J. PAUL OETKEN, District Judge.
Plaintiff Johnny Im brings this action against Defendants Bayview Loan Servicing LLC ("Bayview"), Federal Home Loan Mortgage Corporation as Trustee for Freddie Mac Multiclass Certificates Series 3370 ("FHLM"), and Does 1 through 100, for claims arising out of Defendants' handling of Plaintiff's mortgage. Defendants move to dismiss for lack of subject matter jurisdiction and for failure to state a claim upon which relief can be granted. For the reasons that follow, the motion is granted in part and denied in part.

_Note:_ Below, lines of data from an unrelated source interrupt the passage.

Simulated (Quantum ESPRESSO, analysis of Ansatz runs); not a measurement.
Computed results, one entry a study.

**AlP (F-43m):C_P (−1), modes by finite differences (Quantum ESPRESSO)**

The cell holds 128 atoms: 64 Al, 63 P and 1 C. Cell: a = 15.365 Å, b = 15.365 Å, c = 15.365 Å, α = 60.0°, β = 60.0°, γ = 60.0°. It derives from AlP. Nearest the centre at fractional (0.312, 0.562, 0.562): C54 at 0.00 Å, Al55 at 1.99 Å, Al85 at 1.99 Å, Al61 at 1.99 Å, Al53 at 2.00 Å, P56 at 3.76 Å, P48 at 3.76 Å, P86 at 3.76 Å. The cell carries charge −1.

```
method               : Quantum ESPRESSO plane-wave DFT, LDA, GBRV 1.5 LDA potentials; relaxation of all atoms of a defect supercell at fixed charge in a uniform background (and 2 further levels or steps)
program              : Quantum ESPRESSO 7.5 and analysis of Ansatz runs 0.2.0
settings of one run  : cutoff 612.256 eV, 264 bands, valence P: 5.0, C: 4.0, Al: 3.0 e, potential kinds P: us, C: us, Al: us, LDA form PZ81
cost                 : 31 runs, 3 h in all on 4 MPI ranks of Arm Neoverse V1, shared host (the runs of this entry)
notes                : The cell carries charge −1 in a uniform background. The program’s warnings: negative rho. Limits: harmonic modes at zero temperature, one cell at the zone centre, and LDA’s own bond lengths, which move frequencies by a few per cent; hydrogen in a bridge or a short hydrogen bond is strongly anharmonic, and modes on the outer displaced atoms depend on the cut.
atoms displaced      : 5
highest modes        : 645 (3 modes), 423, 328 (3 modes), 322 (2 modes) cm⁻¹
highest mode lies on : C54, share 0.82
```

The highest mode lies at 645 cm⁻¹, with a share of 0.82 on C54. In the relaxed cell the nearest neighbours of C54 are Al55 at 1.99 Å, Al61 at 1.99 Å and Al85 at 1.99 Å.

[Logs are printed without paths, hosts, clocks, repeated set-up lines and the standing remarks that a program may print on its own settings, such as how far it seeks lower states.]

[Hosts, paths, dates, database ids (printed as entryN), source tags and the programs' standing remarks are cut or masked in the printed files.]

The following facts are taken from the Second Amended Complaint (Dkt. No. 34-1 ("Compl.")) and exhibits attached to Plaintiff's original complaint (Dkt. Nos. 1-1 ("Aff."), 1-2).
In September 2007, Plaintiff Johnny Im purchased a property in Lowell, Massachusetts with a mortgage loan originated by Washington Mutual Bank in the amount of $276,500. (Compl. ¶ 10.) Plaintiff was laid off from his job in May 2009 and subsequently fell behind on his loan payments. (Aff. ¶¶ 5-6.) Plaintiff received notice in March 2015 that he had been assigned an "Asset Manager" from the loan servicer Bayview Loan Servicing LLC (Compl. ¶ 20; Aff. ¶ 4), and sometime thereafter Plaintiff became aware
Between the loan's origination in September 2007 and Bayview's scheduled foreclosure sale in September 2015, Plaintiff's note and mortgage were transferred between several different entities. (Compl. ¶¶ 12-18.) Plaintiff alleges, however, that Defendants "fail[ed] to disclose the[se] various transfers and assignments." (Compl. ¶ 23.) Furthermore, based on a "securitization analysis report" authored by Certified Forensic Loan Auditors, LLC, Plaintiff alleges that Bayview "was not the holder of the note or authorized agent of the note holder" (Compl. ¶ 53), and as a result it did not have "the ability to conduct a sale of the property" (Compl. ¶ 45).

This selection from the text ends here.